Gartner has repeatedly highlighted cyber risk as a top enterprise risk and has predicted that by 2025, a majority of cyber incidents will stem from human behaviour rather than technology failures. In the context of recent ransomware and data breach incidents impacting Indian businesses, what does this tell us about where organisations are still getting cyber risk management wrong?
Most organisations still focus on perimeter defenses, even though breaches often originate from trusted identities inside the network. Identity risk is routinely underestimated, access sprawl, over-privileged users, and inconsistent MFA enforcement across SaaS and email create easy entry points. Too often, cyber is treated as an IT control framework, rather than an enterprise-wide risk discipline that involves finance, HR, procurement, and senior leadership.

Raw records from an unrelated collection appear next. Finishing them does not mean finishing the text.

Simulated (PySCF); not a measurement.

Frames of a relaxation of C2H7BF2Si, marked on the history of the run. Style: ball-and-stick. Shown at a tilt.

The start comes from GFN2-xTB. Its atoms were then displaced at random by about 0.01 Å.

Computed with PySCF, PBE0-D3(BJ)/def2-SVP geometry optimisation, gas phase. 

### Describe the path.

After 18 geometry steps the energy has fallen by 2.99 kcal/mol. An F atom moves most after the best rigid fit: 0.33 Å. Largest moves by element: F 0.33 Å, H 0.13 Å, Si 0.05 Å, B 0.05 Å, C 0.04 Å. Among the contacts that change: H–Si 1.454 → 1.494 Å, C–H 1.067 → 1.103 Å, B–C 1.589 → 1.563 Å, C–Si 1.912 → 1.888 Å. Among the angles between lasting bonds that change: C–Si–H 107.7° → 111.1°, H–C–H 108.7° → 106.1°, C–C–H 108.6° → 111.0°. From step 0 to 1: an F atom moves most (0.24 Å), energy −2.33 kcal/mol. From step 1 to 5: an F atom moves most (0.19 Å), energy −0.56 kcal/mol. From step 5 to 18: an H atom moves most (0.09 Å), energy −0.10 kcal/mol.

When we investigate ransomware or breach incidents, the failure is rarely a missing tool. It almost always comes down to either a compromised credential that should never have had that level of access, or a human decision that bypassed a process under time or business pressure. The real gap isn’t awareness, it’s governance and behavioral enforcement at scale.
From industry-wide claims trends and market data, what are the top three cyber incidents businesses in India are actually experiencing today, not what they fear, but what is happening most often on the ground?
Based on our incident response cases and claims experience, three categories dominate cyber losses, identity-led intrusions, ransomware, often starting from very basic initial access, and Business Email Compromise or payment fraud. What ties them together isn’t a lack of tools or awareness, it’s governance and behavioral enforcement at scale. Strong policies and technology matter, but without disciplined execution and oversight across the enterprise, these threats continue to drive the majority of claims.
In reported cyber insurance claims, how frequently is the trigger something basic like phishing, credential compromise, or poor access control rather than a highly sophisticated attack?
Email and social-engineering driven events are the dominant contributors to cyber claim volume. A recent cyber threat report highlighted that Business Email Compromise (BEC) and social engineering fraud accounted for nearly half of all cyber claims over the past five years. However, whenever there’s any ransomware making news headlines, the initial breach is often surprisingly basic. In fact, a report suggested that more than half of ransomware incidents in 2024 originated from compromised perimeter security appliances. This fact underscores the importance of strengthening the basics and not underestimating the entry points.There have been growing reports of AI-powered fraud, deepfake voice scams, and impersonation attacks targeting finance and HR teams. Are insurers already seeing claims linked to these newer threat vectors?
We have started seeing early signals in claims where the threats are evolving from voice-based impersonation, increasingly targeting finance leaders. AI-assisted phishing is making strategic attacking technique that seems to be more credible, and social engineering is now exploiting organizational workflows rather than just their technical systems.
From a risk standpoint, AI isn’t creating new types of fraud, it’s compressing the effort, time, and skill needed to pull off attacks successfully. What used to take weeks or months can now happen in hours, which makes vigilance, strong controls, and employee awareness more critical than ever.
As Safer Internet Day focuses on safer digital behaviour, what specific cyber controls or practices have you seen make the biggest difference in reducing claim severity or financial loss for businesses?
From my experience, businesses that consistently follow a few key cyber controls see a real difference in reducing claim severity and financial losses. Primarily enforcing a universal multi-factor authentication without any exceptions, especially for email, VPNs, and privileged accounts should be mandatory. Businesses should maintain discipline around least privilege access, avoiding credential sharing, and rapid off boarding of employees who are retiring or leaving the organisation, this strategy pays off.
It is vital to know that backups are critical, but it’s not enough to just have a policy, they need to be tested regularly, including restoration drills, to ensure they actually work when needed. To avoid phishing traps, for payments related actions verification controls must be independent of email instructions.
Finally, role-based cyber training, particularly for finance, HR, and senior management, can be a game-changer. When employees understand the risks and their role in preventing them, businesses not only reduce losses but also build a stronger, security-first culture.